Wednesday 24th March 2010
Thanks to an announcement on Twitter, I’d booked a couple of £6 tickets to see Michael McIntyre’s Work In Progress at Leicester Square Theatre.
Unlike previous occasions where I’d seen Michael McIntyre at the Trent FM Arena, Wembley Arena and The O2, it was nice to see him try out his latest material in a small and intimate venue. As there were no specific seating plans, we arrived early and my mate suggested he’d like to sit right at the front. I was slightly dubious at first especially as the front row was almost touching the tiny stage.
Comedian John Gordillo kicked off the evening, before finally introducing Michael McIntyre. Within seconds, he noticed the lack of air, along with a strange odour in the basement of the Leicester Square Theatre. To his and our amazement, he was handed a foot-long air freshener by the guy behind the bar. This gave him enough ammunition to improvise a whole new routine. Although, I’m not sure he needed to spray as much air freshener as he did, almost causing many of the audience in the front row to pass out. Luckily we all survived and there was no need for the pursuit of any lawsuits.

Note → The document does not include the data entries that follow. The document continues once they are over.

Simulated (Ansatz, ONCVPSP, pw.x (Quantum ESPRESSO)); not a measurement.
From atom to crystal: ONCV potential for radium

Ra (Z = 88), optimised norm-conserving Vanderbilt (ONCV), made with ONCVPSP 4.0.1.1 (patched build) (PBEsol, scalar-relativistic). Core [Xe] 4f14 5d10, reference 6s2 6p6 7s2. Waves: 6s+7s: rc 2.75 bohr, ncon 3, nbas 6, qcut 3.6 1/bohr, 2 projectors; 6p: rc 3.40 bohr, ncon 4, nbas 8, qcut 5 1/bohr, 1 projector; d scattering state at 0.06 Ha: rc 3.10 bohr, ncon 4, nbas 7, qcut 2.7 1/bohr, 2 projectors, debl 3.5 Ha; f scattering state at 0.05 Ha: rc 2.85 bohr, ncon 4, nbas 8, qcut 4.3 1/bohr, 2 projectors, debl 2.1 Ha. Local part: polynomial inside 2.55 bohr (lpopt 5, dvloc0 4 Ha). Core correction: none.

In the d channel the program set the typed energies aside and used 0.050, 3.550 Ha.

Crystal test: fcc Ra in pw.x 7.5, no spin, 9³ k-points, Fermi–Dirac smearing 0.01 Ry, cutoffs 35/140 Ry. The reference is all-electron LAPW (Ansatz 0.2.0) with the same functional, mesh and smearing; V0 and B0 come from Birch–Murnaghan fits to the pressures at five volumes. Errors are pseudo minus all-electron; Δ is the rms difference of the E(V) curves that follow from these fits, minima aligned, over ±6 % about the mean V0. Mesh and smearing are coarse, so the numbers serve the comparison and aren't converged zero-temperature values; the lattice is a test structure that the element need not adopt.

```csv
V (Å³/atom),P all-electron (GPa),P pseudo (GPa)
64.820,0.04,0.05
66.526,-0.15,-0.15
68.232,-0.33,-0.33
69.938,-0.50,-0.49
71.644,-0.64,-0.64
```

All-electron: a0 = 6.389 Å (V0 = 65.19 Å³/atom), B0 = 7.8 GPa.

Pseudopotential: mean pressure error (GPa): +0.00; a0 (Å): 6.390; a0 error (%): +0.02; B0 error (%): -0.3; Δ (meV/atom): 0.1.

Michael McIntyre’s new material was well thought out and at numerous times had the audience in hysterics. The comedy definitely worked well in a smaller venue. He did comment though at one point during the performance, when I slapped my thigh instead of clapping like the rest. I was holding a beer in one hand, but with him no more than a foot away, it hard to miss a lazy attempt at applauding.
He then checked with John Gordillo as to how the performance was going. Having been told he’d managed 40 minutes, he seemed really pleased with the reaction to the new material. Then for some unknown reason, I couldn’t help but jokingly mutter, “well 20 mins was on the air freshener”. McIntyre laughed and then repeated my comment.
In a nutshell, the next 10-15 mins went something like this and throughout the audience was cracking up, including McIntyre.
(MM) [tells the audience] He cheekily said I spent 20 mins talking about the air freshener
(MM) What’s your name?
(MM) Where are you from?
(CS) Winchmore Hill
[I know not to say London to that one – he then did a routine on Harrow on the Hill and I thought that was it]
(MM) What do you do?
[I hate that question. It’s always been my biggest nightmare to be asked that at a comedy event]
(MM) What did you do today?
(CS) Can’t think of anything
[I seriously couldn’t think of a single thing as not much had happened]
(MM) Wow, you’d be really be good at speed dating! From the time you woke up, spanning all those hours, you can’t think of a single thing?
(CS) No. Oh I played darts.
[I actually made that up, as I hadn’t played darts earlier. I couldn’t think of anything at all. I thought it was the best I could do, as I had played almost everyday in the past couple of weeks]
(MM) The only answer you can come up with is Darts. Nothing either side of that.
(CS) No just darts.
(MM) Did you threw a dart, it landed on the keyboard and that’s how you managed to book tickets tonight?
(CS) Yeah something like that.
(MM) Is it real darts or like those fake velcro soft darts?
(CS) No real darts.
(MM) Where do you play with these darts?
(CS) In the backroom.
(MM) And who did you play darts with today?
(MM) Something tells me that you probably lost.
(CS) It was close
[he seemed to like that comment]
(MM) So do you live with anyone?
(CS) No, I live alone
(MM) Oh I feel really guilty now for saying all that stuff!
(MM) Are you here with anyone tonight?
(CS) Yes a friend
(MM) Oh he has a friend!
[MM applauds and turns to my mate]
Now I could relax, as it was my mate’s turn to answer a few questions.
(MM) And what’s your name?
[MM on hearing Italian accent, rolled off a few Italian based jokes, also referring to the Italian on the air freshener. Stefano actually corrects a couple of his pronunciations]
(MM) So where are you from in Italy?
(MM) Florence, amazing beautiful place. Where do you live now?
(SN) Queens Park
(MM) So you came to Queens Park, looked around and thought this is for me, beautiful architecture, I’m leaving Florence.
There was so much more. That was loads of fun and the audience got an extra 15 minutes or so of Michael McIntyre’s astonishment at some of the simplest and bizarre answers in history. I then remembered why I couldn’t think of anything to say as I had gone to bed at 6am, up at 2pm, primarily due to watching 15 episodes of Countdown (mainly the numbers game) and also wrote a review of the previous time I’d seen him. Glad I said I did “nothing” as he would have had a field day with either of those responses. He shook our hands and off he went.
Another memorable and really entertaining evening, with a mixture of immense joy and disbelief. So much so I didn’t get round to taking a photo. I’ve since booked more shows to see Michael McIntyre, but will probably avoid the front row, as no doubt he may try another speed dating routine on me!